Tuesday, 5 July 2011

Emerging church?


Statistics suggest that the church in Britain is facing meltdown. There are many responses but I categorise them basically as twofold. First, a new emerging church is forming tentatively and albeit on a very small scale. This is a localised, uncoordinated, grass roots movement, ignoring the traditional ecclesiasial structures where people are seeking to find ways to live based on the life and teachings of Jesus of Nazareth. This contrasts with the more common institutional response to decline by those who cannot see beyond their inherited views and live within the known structures. These are people who seem to be facing backwards to steer forwards, envisioning a future based on the remembered experiences of the past.

Emerging church is small and locally based, aiming to fit in with peoples lifestyles and without a clergy class to control it. Most of the groups are based on three principles - : a concern to embrace those looking for God; a corporate desire to know and worship God; a commitment to live together that goes beyond superficial friendship. Membership of the groups is open and the boundaries are fuzzy - there are no controls or standards of belief for those joining. It is a community where participation is more important than doctrine and peer to peer help and support is normative. The church always has been tempted to believe it is an end in itself. The characteristics that Jesus showed are less attractive – love, vulnerability, redemptive suffering, service and these living communities try to live out these values in their corporate life. They are participatory, interactive, learning communities with the characteristics of honesty and reality in acknowledging ambiguity and brokenness in the world as they find it. They have minimal structure look for meaning and the voice of God in contemporary culture. There is little or no emphasis on buildings with sacred spaces created on an ad-hoc basis.

But being small, uncoordinated and informal is also a weakness. Should a new form of structural church emerge that gains widespread popular support, and there are large wealthy Christian organisations who using the latest technology and business models to achieve such ascendancy, then these “fresh expressions” of “emerging church” could be crushed and forgotten. They will go down in history as a temporary aberration, just as the hippy Jesus movement of the sixties now is a relic of a past age (though a fond memory for some romantic aging rockers in the church!)

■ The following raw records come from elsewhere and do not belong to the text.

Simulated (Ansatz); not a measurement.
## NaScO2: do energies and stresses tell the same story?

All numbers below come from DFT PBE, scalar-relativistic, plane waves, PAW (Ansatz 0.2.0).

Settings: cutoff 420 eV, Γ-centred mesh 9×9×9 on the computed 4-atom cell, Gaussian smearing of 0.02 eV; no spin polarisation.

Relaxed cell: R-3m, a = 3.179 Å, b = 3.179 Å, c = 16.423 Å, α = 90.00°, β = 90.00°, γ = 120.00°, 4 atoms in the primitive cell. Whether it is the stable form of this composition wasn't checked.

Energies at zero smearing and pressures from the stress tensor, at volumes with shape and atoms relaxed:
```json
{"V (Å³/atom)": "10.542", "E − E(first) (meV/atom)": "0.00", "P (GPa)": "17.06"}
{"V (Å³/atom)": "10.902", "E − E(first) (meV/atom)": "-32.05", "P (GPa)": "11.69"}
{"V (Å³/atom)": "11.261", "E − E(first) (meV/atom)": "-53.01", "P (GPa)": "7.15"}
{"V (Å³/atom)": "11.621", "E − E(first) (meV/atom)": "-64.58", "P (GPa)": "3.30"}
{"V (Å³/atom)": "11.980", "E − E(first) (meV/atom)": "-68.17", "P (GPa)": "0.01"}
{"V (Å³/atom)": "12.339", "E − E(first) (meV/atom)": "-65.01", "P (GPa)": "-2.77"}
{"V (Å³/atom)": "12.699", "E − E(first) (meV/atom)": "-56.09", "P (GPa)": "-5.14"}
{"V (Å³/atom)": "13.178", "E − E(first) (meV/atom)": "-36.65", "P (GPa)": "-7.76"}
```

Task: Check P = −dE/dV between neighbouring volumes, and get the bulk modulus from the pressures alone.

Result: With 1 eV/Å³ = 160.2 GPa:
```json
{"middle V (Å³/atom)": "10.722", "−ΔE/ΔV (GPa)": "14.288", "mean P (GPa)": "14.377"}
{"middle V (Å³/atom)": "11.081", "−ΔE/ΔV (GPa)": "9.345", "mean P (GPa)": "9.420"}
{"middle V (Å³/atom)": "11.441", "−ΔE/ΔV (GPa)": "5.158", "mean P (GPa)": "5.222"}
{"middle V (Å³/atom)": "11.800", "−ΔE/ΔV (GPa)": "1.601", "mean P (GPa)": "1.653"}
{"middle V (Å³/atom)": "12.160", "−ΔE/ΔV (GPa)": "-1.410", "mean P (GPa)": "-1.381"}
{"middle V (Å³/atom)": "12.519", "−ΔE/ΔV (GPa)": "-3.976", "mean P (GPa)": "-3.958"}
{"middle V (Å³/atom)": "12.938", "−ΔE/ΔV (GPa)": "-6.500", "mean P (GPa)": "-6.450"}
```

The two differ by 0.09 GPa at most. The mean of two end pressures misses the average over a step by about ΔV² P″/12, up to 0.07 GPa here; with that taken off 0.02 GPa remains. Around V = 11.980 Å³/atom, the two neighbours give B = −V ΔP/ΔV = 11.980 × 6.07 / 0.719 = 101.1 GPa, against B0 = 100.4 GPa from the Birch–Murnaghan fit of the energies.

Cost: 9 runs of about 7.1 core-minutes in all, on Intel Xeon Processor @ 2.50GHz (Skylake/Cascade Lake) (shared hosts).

Are those living an alternative lifestyle or counter culturally a source for renewal? They are little known beyond their own circles and they have no influence in the all important formation of opinion by the media. How do these experimental experiences become more widely known? Where else is the discourse and experimentation taking place envisioning futures for church away from the tired icons of the denominations. In which forums are significant debates taking place involving innovative blue sky thinking and who, if anyone, is listening?